Hi All, @ines
I hope you are ok and healthy, I have two types of questions, theoretical, implementation
1- I want to know your idea how can I use word2sense for a specific corpus (A book with 7000 sentences) to add more semantic to my word vector or my custom NER
2- How should I implement, I followed this
but I lost a bit, aI could run this comment on my specific corpus
To train meaningful vectors, you typically want to use a lot of text, like 1 billion words. So your 7000 likely won't be enough. Maybe you can find other similar texts from a different source that you can use.
Once you have a sense2vec model, you can then use the vectors to find more similar terms. Not sure if "since" is a good seed term here, because there are not that many similar expressions. It works better for things like (proper) nouns.
like always, very informative! you are right. I have only around 150000 tokens, many thanks, let me suppose that I will find another corpus, can I use the prodigy comments instead of scripts for pre-processing?
is there any other usage of sense2vec that I can use with the combination of NER to expand and improve my entities?
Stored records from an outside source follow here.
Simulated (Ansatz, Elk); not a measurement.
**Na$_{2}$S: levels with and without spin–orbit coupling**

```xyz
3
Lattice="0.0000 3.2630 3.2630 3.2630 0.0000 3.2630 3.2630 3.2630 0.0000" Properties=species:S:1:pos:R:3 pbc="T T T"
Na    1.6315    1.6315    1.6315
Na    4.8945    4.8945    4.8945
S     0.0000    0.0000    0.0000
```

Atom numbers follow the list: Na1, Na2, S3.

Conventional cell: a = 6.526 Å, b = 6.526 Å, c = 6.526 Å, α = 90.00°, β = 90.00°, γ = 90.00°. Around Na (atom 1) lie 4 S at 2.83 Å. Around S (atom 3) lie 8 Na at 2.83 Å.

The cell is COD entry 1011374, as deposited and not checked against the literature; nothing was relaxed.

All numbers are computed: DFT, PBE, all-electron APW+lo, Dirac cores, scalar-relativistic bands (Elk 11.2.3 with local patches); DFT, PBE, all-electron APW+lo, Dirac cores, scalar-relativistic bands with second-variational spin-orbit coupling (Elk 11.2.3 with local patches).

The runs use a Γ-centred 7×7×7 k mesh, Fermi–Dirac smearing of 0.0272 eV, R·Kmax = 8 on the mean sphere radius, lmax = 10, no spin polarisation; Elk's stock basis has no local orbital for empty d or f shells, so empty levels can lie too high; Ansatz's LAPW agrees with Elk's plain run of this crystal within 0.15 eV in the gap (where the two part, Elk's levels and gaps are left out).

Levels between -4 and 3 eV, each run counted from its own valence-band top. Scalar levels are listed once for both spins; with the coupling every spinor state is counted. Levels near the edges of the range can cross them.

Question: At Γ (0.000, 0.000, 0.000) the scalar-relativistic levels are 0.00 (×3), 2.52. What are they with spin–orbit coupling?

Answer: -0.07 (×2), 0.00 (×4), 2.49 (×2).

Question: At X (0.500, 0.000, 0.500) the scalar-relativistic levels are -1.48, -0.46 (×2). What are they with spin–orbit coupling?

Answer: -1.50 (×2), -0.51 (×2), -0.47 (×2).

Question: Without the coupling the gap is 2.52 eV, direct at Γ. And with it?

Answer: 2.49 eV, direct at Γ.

@robertto@ines hope you all are doing well, i am struggling on training custom sense2vec model for language other than English, please help me out, i have already prepared my data as expected, but couldnt figure out to feed the data to the model, any help is appreciated thank you,
Can you share more details on what exactly isn't working for you, or the problem you're hitting?
The step-by-step scripts should show you the full end-to-end process: GitHub - explosion/sense2vec: 🦆 Contextually-keyed word vectors So if you've already prepared your data, you should be able to run those scripts in order, and the 05_export.py script will then output the trained sense2vec vectors.